839 F.2d 285 (6th Cir. 1988), 85-5952, United States v. Knox

Docket Nº:Dorothy Ann KNOX, (85-5952, 86-5089), Kimberly LaWanda Ware
Citation:839 F.2d 285
Party Name:UNITED STATES of America, Plaintiff-Appellee, v.
Case Date:February 12, 1988
Court:United States Courts of Appeals, Court of Appeals for the Sixth Circuit

Page 285

839 F.2d 285 (6th Cir. 1988)

UNITED STATES of America, Plaintiff-Appellee,


Dorothy Ann KNOX, (85-5952, 86-5089), Kimberly LaWanda Ware

(86-5097), Altamont S. Champegnie (86-5200),


Nos. 85-5952, 86-5089, 86-5097 and 86-5200.

United States Court of Appeals, Sixth Circuit

February 12, 1988

Argued Jan. 26, 1987.

Rehearing Denied in Nos. 85-5952, 86-5089 and 86-5097 March 30, 1988.

Page 286

[Copyrighted Material Omitted]

Page 287

William P. Efird (argued), Irvin M. Salky (argued), Memphis, Tenn., Jeffrey A. Miller (argued), Fort Lauderdale, Fla., for defendants-appellants.

W. Hickman Ewing, Jr., U.S. Atty., Memphis, Tenn., Timothy R. Di Scenza, Asst. U.S. Atty. (argued), for plaintiff-appellee.

Before JONES and GUY, Circuit Judges, EDWARDS, Senior Circuit Judge.

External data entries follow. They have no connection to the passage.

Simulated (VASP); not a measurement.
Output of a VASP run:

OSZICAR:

RALPH B. GUY, Jr., Circuit Judge.

A one-count indictment was returned against appellants Knox, Ware, and Champegnie charging them with aiding and abetting one another in the possession with intent to distribute a Schedule II controlled substance (cocaine), in violation of 21 U.S.C. Sec. 841(a)(1) and 18 U.S.C. Sec. 2. The charges arose out of defendants' arrest at the Memphis airport following the discovery of the cocaine in one of the bags in their possession. All three defendants moved to suppress the evidence and a full evidentiary hearing was conducted by the district court. Testimony was given by the arresting officer at the hearing; all three defendants elected not to testify. The district court denied defendants' suppression motions, finding that, although a seizure had occurred, it constituted a permissible investigatory detention based on a reasonable and articulable suspicion that defendants were engaged in criminal activity. The district court also found that none of the defendants had standing to challenge the search of the bag containing the cocaine, since both Ware and Knox had specifically disclaimed ownership of the bag and, therefore, none of the appellants had exhibited a legitimate expectation of privacy as to its contents.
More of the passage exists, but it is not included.